My neighbors suck. Literally. Like, all the time. They are like rabbits. Loud, LOUD rabbits. If you know my neighbors, feel free to pass this post on to them.

 

1. Don’t let your neighbors catch you making a run for it

You know, making a run for it? Those four feet from the bathroom to your bedroom, where if your neighbors happen to be looking out the window on the side of their kitchen they can see you… Or the run from your bedroom to the dryer, where if they happen to be sitting in their living room in-line with the window they can see you… By all means, make a run for it if you have to—sometimes you just don’t have a towel; or there’s no point in getting dressed, just to get undressed, just to get redressed with what’s in the dryer. Just don’t get caught. And if you do get caught…just don’t make eye contact.

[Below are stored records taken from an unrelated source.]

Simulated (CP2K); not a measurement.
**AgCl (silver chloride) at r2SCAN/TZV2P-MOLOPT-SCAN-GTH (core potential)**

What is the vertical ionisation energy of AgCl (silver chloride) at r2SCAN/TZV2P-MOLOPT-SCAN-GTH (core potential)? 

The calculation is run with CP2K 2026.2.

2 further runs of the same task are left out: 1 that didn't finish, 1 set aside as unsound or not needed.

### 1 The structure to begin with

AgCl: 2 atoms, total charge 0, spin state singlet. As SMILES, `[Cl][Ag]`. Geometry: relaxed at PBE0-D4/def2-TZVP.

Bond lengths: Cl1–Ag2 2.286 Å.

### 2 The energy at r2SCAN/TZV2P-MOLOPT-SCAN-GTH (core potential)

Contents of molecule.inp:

2. Don’t let your neighbors see you having sex

Likewise, don’t have sex in that area between the bathroom and your bedroom, or between your bedroom and the dryer. Do it in the kitchen, the living room, the nook, wherever; but don’t do it in-line of windows during normal “at home” hours. This isn’t a rule, just a suggestion for being a good neighbor. If you want to get freaky and don’t mind the awkwardness when you walk out your front door, then do it. Or do it, but with the blinds closed maybe?

3. Don’t let your neighbors hear you having sex

The only thing worse than your neighbors seeing you having sex, is your neighbors hearing you having sex. If they see you, they might laugh. If they hear you, they might get pissed off, throw up, tear apart their room looking for earplugs, etc. Trust me, I know. My neighbors have sex around 2 a.m. every morning. I’d be fine with right before bed at 11 p.m. or just before my alarm goes off at 7 a.m., but 2 a.m. on a weekday??? Rude and awkward cringe / tingle inducing…*

4. Take your neighbors treats when you / they first move in

Nothing cliché here. Seriously, take your new neighbors treats. I took mine a plate of cookies. And guys, they don’t have to be homemade—it’s the thought that counts. Other ideas: take them (especially for older and / or female neighbors) flowers, or booze. So even if you’re a bad neighbor down the road, at least you can say you kicked things off on a good foot.

5. Let your neighbors know before you have a party

A rule I learned as a rebel at Sprague High School: Inform your neighbors before you throw a party. The last thing you want is your neighbors calling the cops on a petty noise complaint.

6. Invite your neighbors to the party

Even better? An extra courteous neighbor will not only inform their neighbors before having a party, they will also invite them to the party! If your neighbors are old and weird, invite them…they probably won’t come anyways. If your neighbors are four hotties, invite them…and invite them over to pre-funk before the party too!

7. Don’t bug your neighbors

Aside from letting your neighbors know you’re having a party, you’re going out of town for an extended period of time, you know who egged their car, etc., don’t bug them! Good neighbors aren’t annoying. Don’t try to sell them stuff. Don’t talk to them in their driveway when they’re obviously on their way out. Say hi when you’re both checking the mail, but don’t linger…in fact, maybe a brief wave /  head nod / smile is better.

8. Love your neighbor as yourself

“Love your neighbors as yourself” should be one of the easiest (maybe only) Commandments you stick to. Be nice! Water their plants if you’re out watering yours and see theirs are browning. Pick up their newspaper if the paperboy missed their porch by a long shot. Offer to feed and walk their dogs when they go out of town. Don’t steal from your neighbors. And don’t sleep with your neighbor’s girl.

9. Don’t take your neighbors’ parking spot

You know what your neighbors’ car looks like. Your neighbor knows what your car looks like. Don’t take their parking spot. That’s how people get their doors keyed!

10. Give your neighbors your phone number

And last, but not least… Give your neighbor your phone number. Exchanging phone numbers at the same time you’re introducing yourself and delivering cookies / flowers / booze is ideal. If they are good neighbors themselves, they won’t use your number to bug you; there’s just a certain peace of mind in transparency and in knowing that if they need to ask a favor (“Turn your damn music down before I call the cops!”) they can.

 

Amen.

 

*UPDATE 9/25/2012: The neighbor and her BF broke up!!!!!